February 11, 1988|TERRY SPENCER | Times Staff Writer

COMPTON — There aren't many jobs that pay $1,200 for 4 1/2 hours work.

But that is what some members of the Compton City Council have received for serving as directors of the city's newly created Public Finance Authority--a job that city records indicate has consisted largely of listening to a prayer and reciting the Pledge of Allegiance.

Since its inception in November, the authority has met 12 times to help manage the proceeds from a recent $40-million redevelopment bond sale. And for every meeting they attend, council members are paid $100.

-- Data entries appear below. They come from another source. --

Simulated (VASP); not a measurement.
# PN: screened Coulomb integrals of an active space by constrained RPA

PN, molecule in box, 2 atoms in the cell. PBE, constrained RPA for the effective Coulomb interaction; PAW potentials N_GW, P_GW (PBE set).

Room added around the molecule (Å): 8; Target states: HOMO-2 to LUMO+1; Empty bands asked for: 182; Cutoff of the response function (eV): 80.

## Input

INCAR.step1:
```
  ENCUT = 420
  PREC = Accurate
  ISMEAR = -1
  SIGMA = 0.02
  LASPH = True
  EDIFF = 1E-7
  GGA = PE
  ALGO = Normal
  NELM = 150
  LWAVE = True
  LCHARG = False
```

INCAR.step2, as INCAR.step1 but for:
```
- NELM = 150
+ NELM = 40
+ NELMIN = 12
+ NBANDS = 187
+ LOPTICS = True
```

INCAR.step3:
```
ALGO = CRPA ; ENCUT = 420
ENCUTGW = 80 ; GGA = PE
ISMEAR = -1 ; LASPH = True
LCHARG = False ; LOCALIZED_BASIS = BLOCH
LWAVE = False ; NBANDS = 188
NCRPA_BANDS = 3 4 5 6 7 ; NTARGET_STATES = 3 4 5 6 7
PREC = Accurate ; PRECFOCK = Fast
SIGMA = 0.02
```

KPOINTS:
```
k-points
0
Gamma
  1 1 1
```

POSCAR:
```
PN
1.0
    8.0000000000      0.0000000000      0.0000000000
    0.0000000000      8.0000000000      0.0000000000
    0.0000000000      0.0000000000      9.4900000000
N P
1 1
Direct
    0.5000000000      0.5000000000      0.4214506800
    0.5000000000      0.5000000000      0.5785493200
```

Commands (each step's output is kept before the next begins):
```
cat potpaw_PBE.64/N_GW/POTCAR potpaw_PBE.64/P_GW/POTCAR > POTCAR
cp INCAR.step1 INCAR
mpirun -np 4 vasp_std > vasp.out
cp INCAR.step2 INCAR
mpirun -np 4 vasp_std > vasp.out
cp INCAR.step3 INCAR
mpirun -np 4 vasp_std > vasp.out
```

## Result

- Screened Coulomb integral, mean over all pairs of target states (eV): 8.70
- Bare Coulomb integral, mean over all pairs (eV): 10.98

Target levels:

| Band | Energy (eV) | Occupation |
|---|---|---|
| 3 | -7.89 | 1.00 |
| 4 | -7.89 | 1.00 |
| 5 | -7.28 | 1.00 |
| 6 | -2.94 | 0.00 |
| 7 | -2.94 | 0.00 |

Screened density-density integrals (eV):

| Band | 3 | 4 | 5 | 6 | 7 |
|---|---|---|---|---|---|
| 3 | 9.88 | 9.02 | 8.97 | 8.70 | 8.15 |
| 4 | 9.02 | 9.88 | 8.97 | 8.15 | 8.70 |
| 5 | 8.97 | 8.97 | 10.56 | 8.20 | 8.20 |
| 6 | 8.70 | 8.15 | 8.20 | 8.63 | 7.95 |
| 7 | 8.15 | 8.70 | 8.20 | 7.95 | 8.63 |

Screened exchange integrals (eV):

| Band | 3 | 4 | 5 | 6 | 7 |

Beyond the 2-hour, 12-minute first meeting in which the authority's charter and bonding regulations were adopted, and a 36-minute second meeting when some revisions were made, only one of the 10 subsequent sessions has lasted longer than 10 minutes.

That meeting--in December--lasted 65 minutes, during which the council gave a $1,000-a-month pay raise to both the city clerk and city treasurer and a $400-a-month raise to the city attorney for their work with the finance authority.

Seven meetings since then have lasted a total of 30 minutes, and only these items were on the agendas:

A prayer led by a local minister.

The Pledge of Allegiance.

Roll call.

Approval of the previous week's minutes.

Audience and board comments, of which there were none.

"There is no reason for a meeting every week," Councilman Maxcy D. Filer said in an interview Monday. When the bond issue was approved last November, Filer was the lone council member to vote against accepting compensation for the finance authority sessions, which are held before the council's regular weekly meeting. "I think we should have the authority meet once a quarter."

The council members also receive $100 a week for their regular meeting plus another $100 a week for serving as the Urban Community Development Commission, which oversees the city's separate Redevelopment Agency.

Those meetings usually last a combined three to five hours and the agenda is accompanied by a large packet of research that council members are encouraged to read in advance.

City Manager James C. Goins said establishment of a finance authority is allowed by the state for cities wishing to do certain types of municipal fund raising. Compton officials said the authority gives them more flexibility in managing the city's revenues.

The $40-million redevelopment bond was floated in part to channel $6.6 million into Compton's general operating accounts, where the city had been facing a $3-million budget deficit. Filer and other critics have said the city would not have gotten into its financial mess if it had been more careful in its spending.

Redevelopment Agency Director Laurence H. Adams had originally suggested that the authority meet every other week. But the council tossed aside that suggestion and decided to convene authority meetings weekly.

"I'm not going to say it was because of the money, but inferences can be made," Filer said. He said he gives his $100 to charity.

"Why should I give it back to the city when they are just going to spend it on something else?" Filer said.

All 12 meetings have been attended by Filer, Councilwoman Jane D. Robbins and Mayor Walter R. Tucker, according to city records. All told, the meetings lasted a combined 4 hours and 35 minutes, which means that the $1,200 each was paid is equivalent to $261 an hour. Councilman Robert L. Adams has attended 10 meetings ($229 an hour), and Councilman Floyd A. James has attended eight ($189 an hour).

Robbins said she has no objection to taking the money because she said a lot of unpaid time was spent by the council researching the authority before its inception. But, she said, perhaps the need for weekly meetings has passed. Robbins said she likes Filer's idea of limiting finance authority meetings to once every three months.

"Maybe that would be a better situation because of the lack of business taking place," Robbins said.

Councilman Adams said he would have no problem if the authority's meeting schedule was reduced. "It seems that after the bonds got issued, the agenda all of a sudden got cleared," he said.

Tucker and James did not return calls for comment this week.